The best examples I can think of are the Legend of Zelda series and the Metroid series, though neither were very good at it at first.  In those games, whenever you achieve a new ability or get a new tool, they will force you to learn how to use it before moving on.  Most of the time, it's also very obvious.  The first time you get the Boomerang in Link games, you generally need it to get out of that very room.  When you can morph into a ball, I guarantee you'll be looking for some small space it can fit into.  They'll also give you messages right at that time to tell you how to use it.  Metroid Prime deviates a little from this, since it requires you to read up on the weapon's data to know what kind of materials it can break.

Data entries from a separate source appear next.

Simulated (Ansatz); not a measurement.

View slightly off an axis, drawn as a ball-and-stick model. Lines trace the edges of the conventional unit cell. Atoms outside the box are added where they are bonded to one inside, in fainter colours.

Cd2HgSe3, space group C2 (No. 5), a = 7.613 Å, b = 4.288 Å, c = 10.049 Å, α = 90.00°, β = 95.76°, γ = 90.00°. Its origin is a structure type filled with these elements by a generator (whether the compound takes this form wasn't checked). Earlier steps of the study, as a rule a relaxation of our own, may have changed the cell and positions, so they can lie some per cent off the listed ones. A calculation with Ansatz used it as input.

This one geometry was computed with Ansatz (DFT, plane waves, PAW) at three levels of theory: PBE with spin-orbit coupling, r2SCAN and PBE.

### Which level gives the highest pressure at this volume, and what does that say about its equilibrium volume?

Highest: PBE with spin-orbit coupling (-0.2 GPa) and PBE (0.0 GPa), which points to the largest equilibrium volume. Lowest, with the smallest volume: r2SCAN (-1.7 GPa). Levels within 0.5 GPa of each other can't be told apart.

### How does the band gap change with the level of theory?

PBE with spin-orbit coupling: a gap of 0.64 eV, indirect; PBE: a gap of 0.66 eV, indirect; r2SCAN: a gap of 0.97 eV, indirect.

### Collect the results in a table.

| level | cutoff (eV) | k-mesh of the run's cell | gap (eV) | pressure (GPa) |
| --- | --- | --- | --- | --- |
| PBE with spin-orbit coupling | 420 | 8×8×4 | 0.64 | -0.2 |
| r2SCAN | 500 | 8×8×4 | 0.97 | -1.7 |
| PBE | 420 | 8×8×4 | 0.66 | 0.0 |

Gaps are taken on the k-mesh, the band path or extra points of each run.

In the next step down, I look at pretty much anything Valve does.  Granted, I have not played Left 4 Dead, but I have no reason to believe it would deviate from the philosophy adopted by Half-Life and Portal.  They almost never explicitly teach you how to do something, unless it's the very basic things or it's counter-intuitive.  The Gravity Gun is one example of that exception, because it's such a vast departure from everything else the rest of the game does (there's even an achievement for going through the next "level" entirely with just that gun).  They generally suggest with some subtlety.  In this example, the level of which I speak is rather devoid of ammunition.  There's some around should you choose not to use the GG, but there's far more objects around you can chuck at your enemies.  There's even a few devices that require the GG to work effectively.  However, you are never required to use the Gravity Gun through the whole ordeal.  It's completely optional, but it's generally in your best interest.  Once you get the shotgun though, things get a bit more lenient and you're encouraged to use that.  "My advice to you is: 'aim for the head.'"
Less effective is the idea of a "tutorial level," once considered a staple for games (and it still hasn't gone away).  Quite ironically, I again refer you to Metroid Prime.  Because Samus generally obtains a lot of enhancements to her suit with each game, it makes sense to people if she somehow loses them in the new game.  In Metroid Prime 1, she has a fair amount of abilities at her disposal immediately and only loses them when a great explosion slams her against the wall.  It is here that a lot of the primary instruction takes place, but there's enough introduced as to be a rather overwhelming to new players by the time you encounter your first boss fight.  Some of it, such as the grapple beam, is recovered so late in the game that you may have forgotten all about it by the time it comes back to you, and you need another whole tutorial to understand it again (in this case, you don't even get that for some time).  In its defense, it had been a long time since a new Metroid game had been made, and I believe this introductory level was used for demos when it was coming out.  They needed something that had a lot of impact for the fans, and it definitely delivered there.
Personally, I prefer the subtle approach.  I remember an interesting motivational phrase that applies here.  "Tell people what to do, not how to do it.  You'll often be surprised by the results."    Lots of great stuff has come out of people just dicking around.  Speedruns are no finer showcase of how this applies to video gaming, but I know specifically that the cancel combo system we have in fighters today came out of a glitch that was never to be in the original Street Fighter.  If people are given a basic understanding of how a system functions without strict guidance on how it's supposed to be used, I believe it tends to lead to a more personal experience.  If playtesters are kept to the same philosophy, you can find interesting interactions you may not have even considered otherwise.  Of course, I know this doesn't always work.  Listening to the commentary of Half-Life 2: Episode 2, when the idea was to have you like prey to a big predator you could not possibly kill, people consistently misinterpreted that to the point that they would empty their ammunition on this invulnerable character and die all without ever realizing that the point was flight, not fight.  They had to add a line saying that you should not kill it before people would realize "I shouldn't attack this thing," and I still was hesitant to try avoiding it.
It's sometimes hard to know what to teach and how well to teach it, but notice time should be taken with it.  Studying is better than cramming.